In the school of Punjabi studies at Panjab University, Chandigarh, new young scholars were also trying to grapple with such ideas and Jagjit Singh, now a professor in the Punjabi Department, was foremost among them. Recently he has published a collection of his research papers, Paath Uttar-Paath (text, meta-text)—Essays Towards Semiotics of Criticism and Punjabi Poetry (Shabadlok Parkashan, Ludhiana).
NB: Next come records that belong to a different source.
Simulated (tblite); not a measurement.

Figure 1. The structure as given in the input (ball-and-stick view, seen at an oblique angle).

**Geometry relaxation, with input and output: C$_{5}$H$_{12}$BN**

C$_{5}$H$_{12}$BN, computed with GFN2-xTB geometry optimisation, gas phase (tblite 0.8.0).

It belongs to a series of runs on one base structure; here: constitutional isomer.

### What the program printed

About a hundred pages in this collection are devoted to Haribhajan Singh’s critical ideas carried in his autobiographical writing, monographs and research papers such as Chola Takkian Wala, Dhuppe Balda Diva, Sahiv Shastar, Sahit te Sidhant, Rupki, and Sistami. As one of the most decorated writers of Punjabi, Haribhajan Singh is a phenomenon that has happened in the world of Punjabi letters, avers Jagjit. Very few Punjabi critics are "discourse conscious" like him. He could use any analytical method—psychoanalysis, Marxism,formalism, structuralism, spiritual-metaphysicalism, etc., to explain a literary text. He makes no bones about adopting this eclectic approach. He holds that his purpose is to understand, interpret and explain a literary discourse, whatever the method. He could use any strategy to dig out the semantic layers that make literary criticism itself a creative activity. The consequent product is called a ‘meta-discourse’ that is a discourse about a discourse, which can be equally illuminating as the original text.

But it has been found that like many other Punjabi critics, he has usually been carried away by smart phrases and in his theoretical work.

Ultimately, Haribhajan Singh as a critic can safely be labelled as a formalist-structuralist, though as a poet or as a writer of creative prose and as an interpreter of Gurbani, he is one of the best in Punjabi. Jagjit’s assessment of Haribhajan Singh as a critic is panegyric rather than objective. There are two analytical pieces in this collection, about Sant Singh Sekhon’s papers on Bhai Vir Singh and His Age and Sensation and Perception in Ancient Poetry. Sekhon, according to Jagjit, adopts a satirical tone about Bhai Vir Singh and while tracing his ancestry links him with Diwan Kaurha Mall, an adviser of Mir Manu, a sworn enemy of the Sikhs in the 18th century. This Sekhon does to present Bhai Vir Singh as a representative of the rising Sikh bourgeoisie and his prose writings have been labelled as "historical romances". Sekhon believes that this class of Sikhs had a schizoid psyche. They were nostalgic about the lost Sikh Raj and at the same time they were keen votaries of the English and wanted to see the Sikhs making progress under them.

The second part of this volume deals with semiotics of poetry, semiology of Nanak Bani, poetics of Punjabi qissa poetry, Heer Waris and its meta-text, nostalgia in Punjabi folksongs and the state of modern Punjabi poetry.

The paper on "nostalgia in Punjabi folksongs" makes an interesting reading. The Punjabi, like many other communities, being a diasporic community, have always been nostalgic about their original ‘home’ which may not exist anywhere except in the deep recesses of their psyche. More often than not, nostalgia is a longing for the ‘past’ since the present is not as sanguine as it was imagined. When the song touches the nerve, tear buds are loosened and man feels a little lighter. The write-up on ‘Heer Waris’ does not go beyond the superficial formalistic structure of this important text of composite Punjabi culture. Nevertheless, by presenting a critique of critique, Jagjit has added a new dimension to literary studies, though he needs more sustained work to consolidate his achievements.